“Good fences make good neighbors”-Robert Frost
What exactly is a boundary, when it comes to relationships? Simply put, a boundary is a limit or space between you and the other person; a clear place where you begin and the other person ends. Think of it as a fence in your backyard. You are the gate keeper and get to decide who you let in and who you keep out, who you let into the whole back yard, or who you let just inside the gate. You may still be keeping a distance, but you are giving them a chance to prove their trustworthiness both physically and emotionally. The purpose of setting a healthy boundary is, of course, to protect and take good care of you.
Healthy boundaries do not always come naturally or easily. We learn to “be” in all kinds of relationships by modeling. In other words, by watching how others handle relationships. In early childhood, it is our parents, grandparents, aunts, uncles, babysitters, and who ever else we were around on a regular basis. As we grow into adolescents, we rely less on parents and more on our friends to help us define ourselves and our boundaries or limits in relationships. If you grew up in a dysfunctional family, then chances are you have not learned how to set a boundary or even really know what it is. Learning to set our own healthy boundaries is an exercise in personal freedom. It means getting to know ourselves and increasing our awareness of where we stand and what we stand for. It means letting go of the unhealthy people in our lives so that we can grow into the healthy person that we were meant to be.
Here are a few tips to help you get started establishing boundaries with your partner in your relationship:
- Communicate your thoughts with one another. Be honest, but respectful when sharing your thoughts and feelings with your partner. It’s totally normal and okay to need time to gather your thoughts and feelings, but don’t use that approach to avoid the conversation.
- Never assume or guess your partner’s feelings. Making assumptions can create a lot of misunderstandings in a relationship. You may feel like you know your partner very well that you feel you’re entitled to assume what they want or need without asking them, but it is always your best bet to ask rather than assume.
- Follow through on what you say. Setting boundaries and not executing them lets the other person think they have an excuse to continue to overstep your boundaries. You shouldn’t make any exceptions to your own boundaries without careful consideration because you may soon find yourself on compromising things that aren’t acceptable to you.
- Take responsibility for your actions. Instead of immediately blaming your partner for the situation or how you’re feeling, take a step back and think about the choices you’ve made in the relationship and see if they may have contributed to the situation. Both partners should be doing this!
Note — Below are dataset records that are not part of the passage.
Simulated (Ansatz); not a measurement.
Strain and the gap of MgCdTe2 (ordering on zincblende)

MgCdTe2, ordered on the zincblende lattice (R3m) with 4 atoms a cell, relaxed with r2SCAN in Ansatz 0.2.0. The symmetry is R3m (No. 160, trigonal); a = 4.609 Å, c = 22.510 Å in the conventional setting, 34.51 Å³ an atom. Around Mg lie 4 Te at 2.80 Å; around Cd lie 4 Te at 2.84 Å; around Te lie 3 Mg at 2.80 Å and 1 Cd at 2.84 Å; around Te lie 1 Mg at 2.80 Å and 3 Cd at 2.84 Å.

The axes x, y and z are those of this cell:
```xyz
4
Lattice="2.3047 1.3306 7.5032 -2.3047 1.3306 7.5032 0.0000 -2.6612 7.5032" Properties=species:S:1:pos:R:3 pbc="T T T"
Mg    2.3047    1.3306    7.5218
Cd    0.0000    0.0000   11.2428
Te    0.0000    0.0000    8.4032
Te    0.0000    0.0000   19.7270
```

- Know when it’s time to move on. You can only share how you desire to be treated in the relationship, and you can’t be responsible for your partner’s feelings or communication. Everyone has the right to be treated with respect and fairness. If your partner can’t respect your boundaries, then it may be time to end the relationship.
Setting and establishing healthy boundaries is a skill, and it takes time! Remember, healthy boundaries don’t come easy, but if you trust your instincts, be open, and practice with your partner, the relationship will only get stronger over time.